Most of the CUDA examples are quite small and I think it won't be easy to write a larger software package with GPGPU support. I'm not sure what's the status is, but what about programs like Photoshop, Final Cut? Also raytracing seems to be quite fast.. What about software like Blender, Cinema4d, POV-Ray? Shipping a 3d package with a raytracer which supports CUDA (or OpenGL) is probably a feasible solution.

I personally think that many developers will use the GPU through a library in the future, for doing computational intensive stuff, such as linalg (CUBLAS), fft or something like this.

Nils
"You can't send a lot of data back and forth the main RAM and GPU ram. (It's dead slow)."Forgot to mention this too, you have to adjust your algorithm so it fits to the memory hierarchy of the GPU. Google for example for "cuda matrix multiplication shared memory"This makes programming even more brain time intensive and since brain time is usually the sparse resource..
Nils
+1  A: 

Check out this podcast: http://www.blogtalkradio.com/teachparallel/2009/06/09/teachparallel-dr-wen-mei-hwu-solving-data-intensive-problems

The main point is it's hard to do and takes enormous amount of time.. (and nerves ;) Also to mention, that the debugger (cuda-gdb) was released just recently. (For Linux, for Windows there is a beta of something for VS) I can also recommend the papers by Wen Mei Hwu just google.

Nils
+1  A: 

I was also impressed going into this but first you have the NVidia cards only issue which is a big turnoff for most open source applications, and in a similar way the uncertainty and immaturity of the field in that you don't really know if the trend will continue (I dont mean the multi core trend which is incredible I mean the offloading computation to the graphics card)

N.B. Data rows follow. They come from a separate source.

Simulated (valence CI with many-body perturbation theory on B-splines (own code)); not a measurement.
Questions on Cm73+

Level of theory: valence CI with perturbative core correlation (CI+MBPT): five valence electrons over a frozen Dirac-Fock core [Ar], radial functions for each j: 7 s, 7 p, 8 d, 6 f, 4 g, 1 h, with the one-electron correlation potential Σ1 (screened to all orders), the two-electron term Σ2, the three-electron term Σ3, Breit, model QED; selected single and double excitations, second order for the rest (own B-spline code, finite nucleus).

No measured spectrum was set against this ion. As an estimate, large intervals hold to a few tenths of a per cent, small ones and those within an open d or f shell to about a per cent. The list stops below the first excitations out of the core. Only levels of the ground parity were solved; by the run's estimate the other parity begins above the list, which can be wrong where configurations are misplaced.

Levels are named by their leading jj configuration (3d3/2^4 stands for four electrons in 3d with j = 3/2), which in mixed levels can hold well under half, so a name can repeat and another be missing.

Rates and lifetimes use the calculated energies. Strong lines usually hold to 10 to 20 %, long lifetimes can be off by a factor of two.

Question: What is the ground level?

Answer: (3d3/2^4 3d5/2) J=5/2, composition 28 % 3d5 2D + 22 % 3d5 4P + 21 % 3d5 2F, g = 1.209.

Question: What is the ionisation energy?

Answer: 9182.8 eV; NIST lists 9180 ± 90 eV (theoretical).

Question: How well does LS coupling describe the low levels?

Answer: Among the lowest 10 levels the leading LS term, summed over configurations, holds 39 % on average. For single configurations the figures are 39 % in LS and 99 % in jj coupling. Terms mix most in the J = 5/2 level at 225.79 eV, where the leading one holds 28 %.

The whole methodology frankly seems quite suspect in terms of global engineering, it has the smacking of organic systems such as the brain that are governed by random factors and not a well planned HPC platform, my guess is that this will change in the very near future to incorporate multicore chips (with less strictness of context etc...) into the mother board much like math processors were incorporated in the past.

Intel and AMD will have the last word here and not only in a bad sense since they have better library writing skills than NVidia.

OpenCL and DirectCompute but mostly OpenCL are also forces to be reckoned with, I mean the whole paradigm balances on the fact that your system code will scale with time and allow larger Ns to be processed, if the hardware shifts around and causes you to rewrite in a different SDK once every several years this whole paradigm collapses.

Veltz
+1  A: 

Well, two main reasons that I can think of:

First, a lot of people still don't have the hardware required to get the kind of speedups seen on powerful GPU machines.

Second, it's still a pretty niche place in terms of programming. It's a (somewhat) new practice and it requires some extra work to get up and running. At least right now, an average programmer that has CUDA experience is hard to find, especially outside of academia.

This is largely due to the first reason in that there isn't a huge CUDA market share. Reasons for CUDA's specific success or lack of success is a different discussion. It would probably center around Nvidia's decision to keep CUDA very much proprietary. A problem with this is that developers and users who have the interest and hardware resources to utilize are very likely running on an open source platform and place value in open source ideals. Time is really what will tell in terms of how this decision turns out for Nvidia. Either way, as it stands, there is some cool stuff to do with CUDA.

Sean O'Hollaren